By Jim Shimabukuro
MIT’s decision to grant credit for MOOC courses in their supply-chain management master’s program1 is the long awaited breakthrough to the next step in online education. With this move, they’re distancing themselves from the pack, creating a huge vacuum that’s sure to suck the others in.
This decision of a top-tier university to recognize MOOCs as a viable alternative for delivering college credit courses was inevitable. It was going to happen, sooner or later. Given the fact that colleges in the U.S. and around the world have been offering completely online credit courses for years, the only question is, what took so long?
Hats off to the MIT administration and faculty for extending the promise of traditional online courses to MOOCs. MOOCs will cover the first half of the course work required for the master’s, and those who do well and are accepted into the program will then be required to register for the remaining half in on-campus classes. Despite this blended approach, this is a gutsy move in more ways than one. It spotlights the first “O” in MOOC, which is the most critical feature in massive open online courses. It also opens the door to the inevitable next step, a proliferation of full undergraduate and graduate degree programs delivered completely online via MOOCs at a fraction of the cost of MIT’s proposed blended model.2
Once that credibility door is opened by an institution such as MIT, which is among the handful of defacto higher ed leaders in online education, it’s pretty much a foregone conclusion that the entire wall between online and onground will crumble.
We’re probably going to see leapfrogging in the coming weeks and months, with the rest of the field scrambling to one up MIT. The intriguing question is, what forms will credit MOOCs take?

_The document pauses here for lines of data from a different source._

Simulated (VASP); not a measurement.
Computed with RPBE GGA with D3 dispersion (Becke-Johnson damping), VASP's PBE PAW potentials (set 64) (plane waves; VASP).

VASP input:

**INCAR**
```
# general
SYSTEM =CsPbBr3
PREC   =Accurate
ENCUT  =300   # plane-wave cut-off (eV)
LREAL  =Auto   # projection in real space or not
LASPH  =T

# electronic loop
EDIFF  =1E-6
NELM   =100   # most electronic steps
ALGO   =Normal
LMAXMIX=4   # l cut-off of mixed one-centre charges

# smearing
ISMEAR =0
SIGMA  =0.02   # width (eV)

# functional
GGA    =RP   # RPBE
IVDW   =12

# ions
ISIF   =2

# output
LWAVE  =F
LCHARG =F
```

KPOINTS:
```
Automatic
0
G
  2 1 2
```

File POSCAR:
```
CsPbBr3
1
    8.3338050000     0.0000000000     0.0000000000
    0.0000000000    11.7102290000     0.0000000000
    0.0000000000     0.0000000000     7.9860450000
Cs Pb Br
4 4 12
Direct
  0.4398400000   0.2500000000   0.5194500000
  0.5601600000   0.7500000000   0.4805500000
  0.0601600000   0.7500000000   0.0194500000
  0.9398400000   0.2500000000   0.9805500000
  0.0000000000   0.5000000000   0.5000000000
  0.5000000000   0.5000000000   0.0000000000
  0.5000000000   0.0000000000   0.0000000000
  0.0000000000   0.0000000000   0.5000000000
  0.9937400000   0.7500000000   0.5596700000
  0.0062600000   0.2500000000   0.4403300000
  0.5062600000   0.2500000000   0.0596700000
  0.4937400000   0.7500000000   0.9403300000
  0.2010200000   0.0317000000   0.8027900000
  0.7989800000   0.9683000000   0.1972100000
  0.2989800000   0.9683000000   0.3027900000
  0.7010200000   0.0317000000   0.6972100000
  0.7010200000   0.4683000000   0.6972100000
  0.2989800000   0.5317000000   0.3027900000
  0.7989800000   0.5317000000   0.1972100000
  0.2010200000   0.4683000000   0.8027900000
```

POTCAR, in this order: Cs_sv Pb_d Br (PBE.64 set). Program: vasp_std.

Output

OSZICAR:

Considering the formless elasticity of MOOCs, options are wide open, limited only by imagination. The most imaginative and creative institutions will, as a first step, take a long hard look at the wealth of possibilities for innovation inherent in the MOOC structure and design courses that will shake up our ages-old model for college courses.
In this last quarter of 2015, we, the world, can begin to look forward to some massive surprises in online college degree options in spring 2016.
1Jeffrey R. Young, “MIT Master’s Program to Use MOOCs as ‘Admissions Test’” (Chronicle of Higher Education, 7 Oct. 2015).
2This paragraph was expanded on 10/8/15 at 19:13 to clarify the blended nature of the pilot program.